Besides the obvious failures of Chicago in negotiating parking structure and parking meter operation ("Chicago's ongoing debacles: parking and governance") and DC's bus shelter contract--which wasn't terrible but in retrospect has a number of gaps--here are some current examples:
1. Purple Line Light Rail, Suburban Maryland. The design-build-operate contract between the State of Maryland and the Purple Line Partners consortium is very specific. PLP is committed to only doing what's in the contract. So projects that can better leverage the new transit infrastructure for other improvements across the transit network along with increasing and receiving more quickly economic development benefits are off the table.
Before and after: Withens Avenue, Hillsborough neighborhood of Sheffield. Photo: Sheffield Tree Action Groups.
2. Sheffield, UK Public Space Maintenance Contract will result in the loss of thousands of trees. In Sheffield, the local government signed a contract with Amey, a unit of the Spanish infrastructure firm Ferrovial, to maintain streets and public spaces.
In an extremely conservative evaluation of the risks present in the public space, conducted after the contract was signed, the firm determined that more than 6,000 trees needed to come down "because various individual trees contribute to unsafe conditions." They've been taking them down, despite the reality that they aren't threats to public safety and despite the value of trees not only as an element of public space, but as a positive contributor to public health in terms of air quality effects.
According to Monbiot:
But, the council tells me, “alternative engineering solutions … are not funded within the contract”. So they cannot be applied, regardless of any cost savings, and regardless of common sense. The terms of the contract were locked in for 25 years in 2012, and cannot be changed. It specifies that the trees must be felled, so down they must come.Such contracts need opt-out clauses and opportunities for public consultation. And I think, at least in the US system, because of the way the tree cutting is nonsensical, it would be challengeable in the US Courts.
Nor can there be meaningful engagement with local people – that, too, would stand outside the terms of the contract. The council has claimed that the issue is too big and too contentious for a public consultation to handle. In a democratic system, big and contentious are generally considered to be reasons for consultation.
3. Wellington, New Zealand to dump electric trolley bus system. I wouldn't know about this except for e-correspondence with Nigel, who lives in New Zealand.
There the problem derived from splitting up responsibility for the system into three separate tranches: bus service; electricity generation; and catenary infrastructure--putting the responsibility for maintaining the catenary on the local government, separating this from the revenue stream deriving from transit service.
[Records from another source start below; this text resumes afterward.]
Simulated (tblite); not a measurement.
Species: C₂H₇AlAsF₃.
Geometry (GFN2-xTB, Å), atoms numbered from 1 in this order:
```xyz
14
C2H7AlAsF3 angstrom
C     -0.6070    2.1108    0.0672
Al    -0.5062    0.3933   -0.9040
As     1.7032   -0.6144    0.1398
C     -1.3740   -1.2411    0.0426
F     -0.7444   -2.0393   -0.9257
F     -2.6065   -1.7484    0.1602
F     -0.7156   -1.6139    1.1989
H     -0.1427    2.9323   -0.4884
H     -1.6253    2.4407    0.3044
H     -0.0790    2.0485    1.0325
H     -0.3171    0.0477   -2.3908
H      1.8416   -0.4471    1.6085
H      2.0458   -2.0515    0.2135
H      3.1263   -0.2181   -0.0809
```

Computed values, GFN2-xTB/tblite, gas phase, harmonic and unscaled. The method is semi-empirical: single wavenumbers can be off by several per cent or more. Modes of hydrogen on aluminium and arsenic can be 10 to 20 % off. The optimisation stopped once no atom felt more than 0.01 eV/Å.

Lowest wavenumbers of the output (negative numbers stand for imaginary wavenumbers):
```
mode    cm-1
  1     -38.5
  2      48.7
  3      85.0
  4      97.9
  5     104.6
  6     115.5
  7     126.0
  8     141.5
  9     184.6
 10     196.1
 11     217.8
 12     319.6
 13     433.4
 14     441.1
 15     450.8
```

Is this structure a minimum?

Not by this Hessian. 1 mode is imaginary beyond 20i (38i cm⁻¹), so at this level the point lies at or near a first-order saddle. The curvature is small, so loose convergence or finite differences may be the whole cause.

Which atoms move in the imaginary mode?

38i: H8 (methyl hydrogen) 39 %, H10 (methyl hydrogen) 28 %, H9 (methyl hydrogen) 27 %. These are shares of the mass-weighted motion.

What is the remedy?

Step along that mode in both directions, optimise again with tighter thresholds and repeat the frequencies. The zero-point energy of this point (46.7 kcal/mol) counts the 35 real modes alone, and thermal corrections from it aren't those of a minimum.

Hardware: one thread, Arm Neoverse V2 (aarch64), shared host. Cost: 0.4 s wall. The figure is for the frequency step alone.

Now that the catenary needs to be upgraded, the local government doesn't want to spend the money, despite sustainability concerns, they respond that they can use electric buses instead.
-- "Wellington's trolley buses take last ride after Transport Minister says he won't save them
4. Conflict between bus shelter operator Outfront Media and kiosk operator Civiq in Miami over installing kiosks next to bus shelters, competing for advertising. Bus shelter operation is the means for advertising companies to "deliver" eyeballs to advertisers by utilizing shelter walls for advertising display.
Typically the contracts between a local government or transit agency provide "free" bus shelters in return for the ability to place advertising within the shelters. Usually the contracts require exclusivity for the bus shelter/street furniture provider--in some contracts the company only provides bus shelters Clear Channel/Adshel), while other firms (such as Cemusa and JCDecauz) may provide bike shelters, news-stands, kiosks, and even bicycle sharing systems as part of a broader array of street furniture offerings.
Also some companies, to induce cities to sign contracts to allow for digital advertising, which allows for "putting more ads in the same amount of physical space," offered much higher revenue splits than were typical of analog-based advertising contracts ("Electronic billboards attractive to cities," San Diego Union-Tribune).
In Miami, Outfront Media (they also have the contract for advertising within the WMATA transit system) has the bus shelter contract, which until now, included the exclusive ability to put advertising in the public space--that is, property controlled by local government. Civiq, one of a number of companies developing digital kiosks, got a contract to put kiosks at bus shelters. The kiosks will provide information on transit schedules, local attractions, and include Wi-Fi points, paid for by sales of advertising.
Outfront says you choose: either the bus shelters stay and the kiosks go or vice versa ("Stay dry or stay online? At bus stops, it’s free Wi-Fi versus shelters," Miami Herald).
(Note that likely a similar conflict could occur in DC, if the smart kiosk operator manages to get design approvals for their project, "Washington D.C. digital kiosks and sensors to harvest wealth of urban data," Architects Newspaper.)
Interestingly, the conflict also crosses jurisdictions, the City of Miami and Miami-Dade County for one. The Civiq contract is with the county. The company needs to negotiate separate agreements with each city. (In the DC metropolitan area, each jurisdiction is separately responsible for bus shelters.)
Separately, there is interesting coverage about failures in the development of the tram system in Edinburgh, Scotland.
Former city councilor Gordon Mackensie testified that (1) city governments and councilors often lack the expertise to properly handle, construct, and oversee such projects; (2) when problems occur, political parties can be more focused on using failures to criticize and demean the party in power (e.g., "John Carson and Gordon Mackenzie: Is it time to Ditch the trams?," Scotsman, 2011), rather than focus on achieving the best possible public outcome.
The Edinburgh Tram system was delivered five years late, over budget, and with a shorter route than planned.
Mackenzie suggests that in Scotland (as in Ireland) perhaps a national authority should be responsible for handling such projects ("Tram inquiry: Council shouldn't have led such a complex project," Edinburgh Evening News). That even a city government as large as Edinburgh didn't have enough countervailing power to be able to function as an equal party vis a vis the construction company building the system.
In the US context, I've suggested that perhaps metropolitan-scale authorities should take on such projects, although we have had plenty of contract management failures at all levels of government--local; regional; state; multi-state; and national--across the country.